We’re comfortable politically with the, with the countries that we’re operating in. We have a lot of experience in those countries. We’ve had a lot of success in those countries. And as I say, we’re very pleased to add one in North America.
Our production growth going forward, you can see the Red Lake mine down here at the bottom and then you can see the current Wheaton River production right here and then you can see the projects coming on. Amapari will start later this year and then we’ll add Los Filos at the beginning of ‘06 and then the Red Lake expansion completes
it up to here which gets us to the million and a half ounces. All of these are being built. All of these are paid for. One’s in expansion. The other two are under construction. We see very little execution risk with either one of these.
As far as the cost of production, as we mentioned here we are down here at 59 dollars. And this 59-dollar number depends on a copper price, for those that are interested, of around 90 cents. So we’re not using $1.40 copper to get to this number. If people think copper’s going to go lower than that, if you take your copper all the way down to 50 cents, add about 40 dollars to this so we’d still be below 100 dollars of copper, almost disappeared. So be a very low-cost producer and this number stays that way going out for many, many years in the future.
These are the financial results for the first nine months of this year. You can see Goldcorp here at 63 million, you can see Wheaton at 136 million and you can see Glamis at 10 million dollars. Obviously the first two here are very, very profitable and these are I would say a normal year for Goldcorp. They have of course held back
some of their gold, which would have made this higher had they sold it. For Wheaton this is a normal quarter or a normal nine months for us. Nothing special in there. We can expect this to continue over that period of time. Obviously Glamis has some growth coming up in the future but it’s in the future and, and one always has to consider the execution risk etcetera going forward when so much of their future cash flow and production is still to come.

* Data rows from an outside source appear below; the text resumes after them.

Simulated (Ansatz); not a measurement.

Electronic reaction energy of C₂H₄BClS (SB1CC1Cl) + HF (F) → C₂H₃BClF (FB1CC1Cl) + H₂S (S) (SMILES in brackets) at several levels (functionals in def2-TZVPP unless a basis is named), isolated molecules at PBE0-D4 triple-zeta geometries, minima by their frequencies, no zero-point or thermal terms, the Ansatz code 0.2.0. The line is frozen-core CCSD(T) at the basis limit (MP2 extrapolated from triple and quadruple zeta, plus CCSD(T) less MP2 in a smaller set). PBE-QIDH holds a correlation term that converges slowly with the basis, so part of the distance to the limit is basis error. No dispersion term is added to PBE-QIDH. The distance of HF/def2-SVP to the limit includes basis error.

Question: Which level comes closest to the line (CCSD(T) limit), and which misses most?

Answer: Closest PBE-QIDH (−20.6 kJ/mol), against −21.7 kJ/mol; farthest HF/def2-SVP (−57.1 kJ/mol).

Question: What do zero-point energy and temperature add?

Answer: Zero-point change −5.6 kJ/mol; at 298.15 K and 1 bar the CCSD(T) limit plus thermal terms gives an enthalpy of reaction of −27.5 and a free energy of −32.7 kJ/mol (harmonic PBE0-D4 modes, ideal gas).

If you look at the current financial picture you can see Goldcorp with over 350 million dollars in cash and securities, Wheaton with over 100 million dollars and Glamis with 20 million dollars and I believe they have capital expenditures coming up that would more than chew up that 22 million dollars.
Just a comment about, about Wheaton here. In addition to what’s showing here in cash, as far as our ability to grow we’ve got lines of credit of 375 million dollars so that gets us to about half a billion. And then of course we’ve got our shares in Silver Wheaton which are worth over 200 million. So Wheaton on its own has the ability to
go out and spend up to 700 million dollars without issuing any more shares and without raising any more equity. So we’re in a very, very, very strong position.
All the companies have no debt and I believe all of them are unleveraged, although I believe Glamis has permission to leverage should they decide to do it.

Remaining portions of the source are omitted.